PETALING JAYA: Three students from the Asia Pacific University of Technology and Innovation, emerged winners of the Intel AI Global Impact Festival 2023, beating 125 other teams, which competed from Sept 13 to 20.
Rohit Thomas, 25, Ng Joo Kiat and Cajun Tai Ka Joon, both 23, also showcased their project at the Global Partnership on Artificial Intelligence Summit 2023 held in New Delhi, India from Dec 12 to 14.
Their project titled “RescueAI: Smart city disaster digital twin with robotic autonomy”, showcased exceptional innovation and demonstrated the immense potential of artificial intelligence (AI) in addressing real-world challenges.
The Intel AI Global Impact Festival is an annual event focused on digital readiness, bringing together next-generation technologists, academia, ecosystem partners, and government collaborators to showcase the innovation and impact of AI.
Thomas, who has a bachelor’s degree in electrical and electronics engineering, played a pivotal role in the winning project.
He said their project’s advanced disaster management system addresses plastic waste reduction and safeguards marine and human life.
“Utilising state-of-the-art technologies such as digital twin, a language processing tool improved for better speech recognition, AI-enabled drones, and a sensor for object detection, our RescueAI project allows emergency responders to quickly ascertain available resources for effective disaster management and flood prevention.”
Thomas said his team harnessed cutting-edge technologies and methodologies to elevate the capabilities of the digital twin and robotic autonomy in disaster response scenarios. One innovation involved integrating natural language processing (NLP) and machine vision into a public-facing mobile app.
“This allowed the system to automatically process and analyse reports submitted by users to discern if the accompanying images depicted actual disasters,” he added.
“The AI and NLP capabilities eliminated the need for human intervention in the verification process. Once verified, the information is seamlessly fed into the digital twin and instantly updates the 3D map.
“In situations like disaster response, this automated workflow significantly speeds up the rescue process, emphasising the critical importance of every second in saving lives.”
During the competition, Thomas said the digital twin and robotic autonomy were put to the test in realistic disaster scenarios.
A mobile app facilitated image uploads, with backend AI inference connecting to the digital twin to display GPS locations. Real-time integration of rain effects in the digital twin relied on data from a flood weather station.
Additionally, he said the system’s response time in natural language understanding was evaluated for commanding drones, while
visual-linguistic-motor response was tested to recommend ideas based on uploaded images, specifically in flood and fire situations.

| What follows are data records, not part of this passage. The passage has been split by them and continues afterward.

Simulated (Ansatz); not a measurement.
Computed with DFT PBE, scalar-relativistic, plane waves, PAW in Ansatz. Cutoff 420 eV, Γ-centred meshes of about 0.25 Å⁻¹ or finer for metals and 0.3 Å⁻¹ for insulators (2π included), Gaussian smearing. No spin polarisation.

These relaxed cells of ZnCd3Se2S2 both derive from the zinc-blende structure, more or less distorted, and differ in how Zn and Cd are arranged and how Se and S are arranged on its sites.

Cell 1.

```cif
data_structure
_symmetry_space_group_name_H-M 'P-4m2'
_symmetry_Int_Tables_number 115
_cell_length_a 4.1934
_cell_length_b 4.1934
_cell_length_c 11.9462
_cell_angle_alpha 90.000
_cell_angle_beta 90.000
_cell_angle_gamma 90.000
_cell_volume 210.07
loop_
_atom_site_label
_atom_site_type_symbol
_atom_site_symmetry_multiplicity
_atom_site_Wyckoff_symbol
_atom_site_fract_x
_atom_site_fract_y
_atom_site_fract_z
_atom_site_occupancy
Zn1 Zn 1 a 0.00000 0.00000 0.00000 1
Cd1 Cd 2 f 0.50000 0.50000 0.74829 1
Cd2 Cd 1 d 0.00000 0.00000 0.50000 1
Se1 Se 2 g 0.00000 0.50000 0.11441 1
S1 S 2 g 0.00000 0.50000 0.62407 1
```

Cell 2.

A primary challenge the team encountered during the competition was achieving full autonomy for the drone, positioning it as the initial responder in the system.
“To address this, we initially simulated the entire flight path in software, ensuring precision and reliability, before deploying the coordinates to guide drones in the real world.
“This approach allowed us to meticulously plan and test the autonomous capabilities, mitigating potential risks and ensuring the effective and responsive role of the drone as a first responder in the system,” he said.
“The strong hardware and support from Intel empowered us to harness advanced computing capabilities, facilitating the creation of an efficient and innovative solution for the competition.”